Jesus knew this story of the manna and the quail. As he taught his disciples to pray he picked up on this story and prayed “Give us today our daily bread.” Jesus reminded the disciples, and us, that we are dependent on God for our food and for our lives. We need God every day. Let me share with you two reflections on this prayer.
First, when we pray “Give us today the food we need” we are affirming the goodness of God’s creation and that God cares for our bodies. In our world today there is a dualistic belief. Dualism is the idea that the spiritual world is different than the physical world. God is interested in the spiritual world, but not in the physical world. The creation, including our bodies, is corrupt and evil. Salvation is being set free from the physical world so that we can be true spiritual beings.
2000 years ago the early Church struggled with this idea. One of the main rivals to the early Christian faith was a religion called Gnosticism. Gnostics believed that the physical world was created by a lower god, a second-rate god. Some even associated the God of the Old Testament with the god of creation. Above this god of creation was the true god, the all-powerful god. Salvation was deliverance from this evil, physical world. This salvation came through knowledge. The Greek word for knowledge is gnosis, therefore the term Gnosticism. (Gnosis has a silent g, just as knowledge has a silent k.) Some Gnostics even believed that this knowledge came through Jesus.
The earliest Christians rejected Gnosticism. They proclaimed that Jesus was fully God and fully human. He had a body. He lived in the physical world. Therefore the physical world is not evil. When Jesus prayed “Give us today our daily bread,” he was teaching that the physical world is good and that God cares what happens in it. A Gnostic would never pray that prayer.

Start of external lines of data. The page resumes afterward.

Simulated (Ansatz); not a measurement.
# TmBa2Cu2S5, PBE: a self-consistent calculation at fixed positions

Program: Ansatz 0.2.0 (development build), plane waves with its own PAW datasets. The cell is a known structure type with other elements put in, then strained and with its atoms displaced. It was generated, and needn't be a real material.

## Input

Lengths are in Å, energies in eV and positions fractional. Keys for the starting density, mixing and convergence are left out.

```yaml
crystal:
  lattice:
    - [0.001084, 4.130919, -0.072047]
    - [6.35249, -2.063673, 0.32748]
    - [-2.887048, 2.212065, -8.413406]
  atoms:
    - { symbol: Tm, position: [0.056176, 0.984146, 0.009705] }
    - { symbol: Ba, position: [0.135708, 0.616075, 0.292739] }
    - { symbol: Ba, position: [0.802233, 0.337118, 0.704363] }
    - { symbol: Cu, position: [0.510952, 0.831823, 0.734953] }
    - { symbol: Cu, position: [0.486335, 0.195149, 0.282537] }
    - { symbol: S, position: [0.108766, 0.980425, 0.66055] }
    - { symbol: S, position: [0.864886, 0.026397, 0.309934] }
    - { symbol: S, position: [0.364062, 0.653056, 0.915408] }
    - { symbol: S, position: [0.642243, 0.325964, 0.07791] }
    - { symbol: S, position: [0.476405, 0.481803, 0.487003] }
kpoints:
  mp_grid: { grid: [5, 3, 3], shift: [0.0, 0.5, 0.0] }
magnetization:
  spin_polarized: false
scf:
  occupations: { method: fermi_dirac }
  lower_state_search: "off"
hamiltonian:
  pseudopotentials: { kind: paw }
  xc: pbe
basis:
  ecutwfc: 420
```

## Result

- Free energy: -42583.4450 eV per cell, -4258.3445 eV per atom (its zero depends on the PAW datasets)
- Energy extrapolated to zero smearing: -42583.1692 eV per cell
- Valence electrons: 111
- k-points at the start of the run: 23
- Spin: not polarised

“Give us today the food we need to sustain our bodies.” This prayer reminds us that the physical world is not evil. Salvation is not deliverance out of the physical world. God is the creator and cares about the creation. God cares about the physical world, including our bodies. God provides for our basic physical needs. God wants us to have enough food, good health and life in abundance. This message is a wonderful comfort whenever we are worried about our lives. It is also a challenge for us to care for our bodies. It is a call to make sure we get enough sleep, that we exercise on a regular basis and that we eat a healthy diet.
God cares what happens to you. He cares what you do to and for your body. Take comfort in the good news that God wants to provide for your basic, physical needs. Therefore we pray, give us today the food we need.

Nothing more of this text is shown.